Skip to content

BAL DB should key by (blockNumber, blockHash), not blockHash alone, to avoid RocksDB write amplification #11504

@asdacap

Description

@asdacap

Problem

The Block Access List (BAL) DB introduced for EIP-7928 currently keys entries by blockHash alone:

  • src/Nethermind/Nethermind.Blockchain/BlockAccessLists/BlockAccessListStore.cs:
    public void Insert(Hash256 blockHash, BlockAccessList bal)
    {
        using NettyRlpStream rlpStream = BlockAccessListDecoder.Instance.EncodeToNewNettyStream(bal);
        balDb.Set(blockHash, rlpStream.AsSpan());
    }

Block hashes are uniformly random, so consecutive inserts land at random positions in RocksDB's keyspace. Combined with the large value size of a BAL — empirical mainnet measurements put it at ~91 KB raw / ~43 KB Snappy-compressed on average, with p95 around 74 KB compressed (see EIP-7928 BAL size analysis) — this is close to half the size of the block body itself, which currently averages ~167 KB on mainnet.

Random-position writes of large values is the worst case for an LSM tree:

  • New keys are scattered across all SST levels, so compaction has to repeatedly rewrite large existing SSTs to merge in tiny amounts of new data.
  • Write amplification grows roughly with the size of L_max divided by the size of new ingest per compaction cycle, and the large per-record size makes each compaction cycle expensive in absolute bytes.
  • There is no opportunity for trivial-move (a.k.a. "trivial move compaction") optimizations, because new keys overlap the entire existing key range.

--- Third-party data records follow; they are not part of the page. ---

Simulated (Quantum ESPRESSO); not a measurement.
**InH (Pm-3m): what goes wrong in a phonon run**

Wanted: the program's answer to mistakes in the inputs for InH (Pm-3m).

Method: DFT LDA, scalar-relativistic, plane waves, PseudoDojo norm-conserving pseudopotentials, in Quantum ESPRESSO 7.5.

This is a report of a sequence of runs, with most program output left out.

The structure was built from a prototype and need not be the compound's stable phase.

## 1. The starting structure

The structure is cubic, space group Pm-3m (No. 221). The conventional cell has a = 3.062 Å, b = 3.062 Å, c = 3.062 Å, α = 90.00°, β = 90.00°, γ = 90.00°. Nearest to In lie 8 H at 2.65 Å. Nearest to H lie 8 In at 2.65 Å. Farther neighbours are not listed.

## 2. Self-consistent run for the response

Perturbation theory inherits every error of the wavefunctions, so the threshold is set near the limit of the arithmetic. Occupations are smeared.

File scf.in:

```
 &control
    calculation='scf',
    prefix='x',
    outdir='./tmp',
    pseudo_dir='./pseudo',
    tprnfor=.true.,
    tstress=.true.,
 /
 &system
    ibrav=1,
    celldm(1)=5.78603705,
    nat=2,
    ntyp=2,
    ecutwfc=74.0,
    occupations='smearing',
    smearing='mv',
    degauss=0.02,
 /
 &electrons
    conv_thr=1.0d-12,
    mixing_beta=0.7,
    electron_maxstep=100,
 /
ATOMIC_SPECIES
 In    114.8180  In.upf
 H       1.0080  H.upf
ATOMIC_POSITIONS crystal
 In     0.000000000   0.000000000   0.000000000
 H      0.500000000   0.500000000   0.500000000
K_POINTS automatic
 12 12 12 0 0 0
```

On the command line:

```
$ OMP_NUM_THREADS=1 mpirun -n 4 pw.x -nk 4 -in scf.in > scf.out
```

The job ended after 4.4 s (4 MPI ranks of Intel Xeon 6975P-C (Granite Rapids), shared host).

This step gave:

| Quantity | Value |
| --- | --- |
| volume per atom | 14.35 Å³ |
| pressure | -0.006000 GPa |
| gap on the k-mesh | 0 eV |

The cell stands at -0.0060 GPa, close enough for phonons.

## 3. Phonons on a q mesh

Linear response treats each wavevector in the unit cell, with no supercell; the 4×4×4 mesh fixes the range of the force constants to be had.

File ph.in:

This is exactly the problem that motivated the migration of the blocks DB, receipts DB, and headers DB away from pure-blockHash keys to a (blockNumber, blockHash) composite key. With block-number-prefixed keys:

  • New writes are monotonically increasing in key order, so they always land at the right edge of the keyspace.
  • Compaction degenerates to mostly trivial-move between levels — no rewriting of historical data.
  • Range scans by block number become possible.
  • Pruning (deleting BALs older than N blocks) becomes a contiguous range delete instead of scattered point deletes.

Proposal

Change the BAL DB key from blockHash to a composite (blockNumber, blockHash) key, matching the convention already established by BlockStore, HeaderStore, and PersistentReceiptStorage.

API-side, the lookup signature should accept (long blockNumber, Hash256 blockHash) (with a fallback path for legacy callers that only have a hash, the same way the other stores handle it).

Files involved

  • src/Nethermind/Nethermind.Blockchain/BlockAccessLists/BlockAccessListStore.cs
  • src/Nethermind/Nethermind.Blockchain/BlockAccessLists/IBlockAccessListStore.cs
  • All call sites of IBlockAccessListStore.Insert/Get/Delete

Notes

  • This should be done before EIP-7928 ships on mainnet — migrating the key layout after a real BAL DB has accumulated on user nodes is much more painful than getting it right up front.
  • The same encoding helper used by BlockStore / HeaderStore (Bytes.Concat(blockNumber, blockHash) / the existing BlockKeyEncoder) can be reused.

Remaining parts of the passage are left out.